Makes sense. Thanks! The complicated part - I wanted to know the name thingy so that I can expand the query to apply to all nodes in the XML file. But now it seems harder than I thought. How can I select all and only distinct nodes and show their count of occurrences?
I tried this code to get the name automatically let $x := //book_xref let $c := count($x) return concat($x/name(), $c) but it doesn't work. What's wrong?
@Fenil - $x would be 4 occurrences of book_xref so when you do $x/name() in the concat you should get an error about the first argument to concat being a sequence of one or more characters.
Makes sense. I was able to make it work now. Regarding your code for fetching all nodes, that worked like a charm on my smaller test files but failed to execute on a regular large file due to memory allocation scarcity. To what you said about efficiency, how does one optimize a query like that? What will be your efficient way to do it?
@Fenil: Please accept this answer if it's helped, and ask your new questions as actual questions themselves -- they're too significant for comment-based follow-up. Thanks.
|
2

For your initial goal, @daniel-haley already has a concise solution.
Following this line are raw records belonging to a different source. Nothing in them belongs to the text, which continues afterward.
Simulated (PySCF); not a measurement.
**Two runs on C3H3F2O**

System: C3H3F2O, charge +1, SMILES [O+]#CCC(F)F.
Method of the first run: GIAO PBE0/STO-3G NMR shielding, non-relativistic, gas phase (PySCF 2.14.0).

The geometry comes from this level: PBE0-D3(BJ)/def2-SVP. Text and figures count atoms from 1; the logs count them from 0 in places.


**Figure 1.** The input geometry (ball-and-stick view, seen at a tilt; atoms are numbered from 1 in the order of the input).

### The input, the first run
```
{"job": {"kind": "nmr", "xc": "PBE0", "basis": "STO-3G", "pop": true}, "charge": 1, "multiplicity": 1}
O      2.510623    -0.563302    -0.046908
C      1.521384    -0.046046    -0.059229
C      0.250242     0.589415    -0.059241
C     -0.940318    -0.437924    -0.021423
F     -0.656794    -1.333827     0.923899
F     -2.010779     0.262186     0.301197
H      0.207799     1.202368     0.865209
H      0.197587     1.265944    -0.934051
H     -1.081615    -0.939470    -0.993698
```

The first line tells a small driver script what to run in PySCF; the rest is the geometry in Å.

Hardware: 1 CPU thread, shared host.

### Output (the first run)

If you want to efficiently count the number of occurrences of all element names in a document, in XQuery 3.0 you can use maps and the fn:fold-left(...) function to iteratively process all elements and keep counts that (at least in XQuery processors that support iterative evaluation) never have all elements in memory at the same time, not even the ones of the same name:

fold-left(
  //*,
  map{},
  function($map, $node) {
    let $name := $node/local-name()
    return map:merge((map { $name: ($map($name), 0)[1] + 1 }, $map))
  }
)

The simpler solution using group by is a lot more readable, but potentially less memory efficient:

map:merge(
  for $node in //*
  group by $name := $node/node-name()
  return map { $name: count($node) }
)

The result is the same for both queries:

map {
  'price': 4,
  'book': 4,
  'books': 1,
  'book_details': 4,
  'master_information': 4,
  'book_xref': 4,
  'xref': 8,
  'description': 4,
  'publish_date': 4
}

1 Comment

Thanks, Leo! I'm new to XQuery and this is helpful to know! Appreciate your input.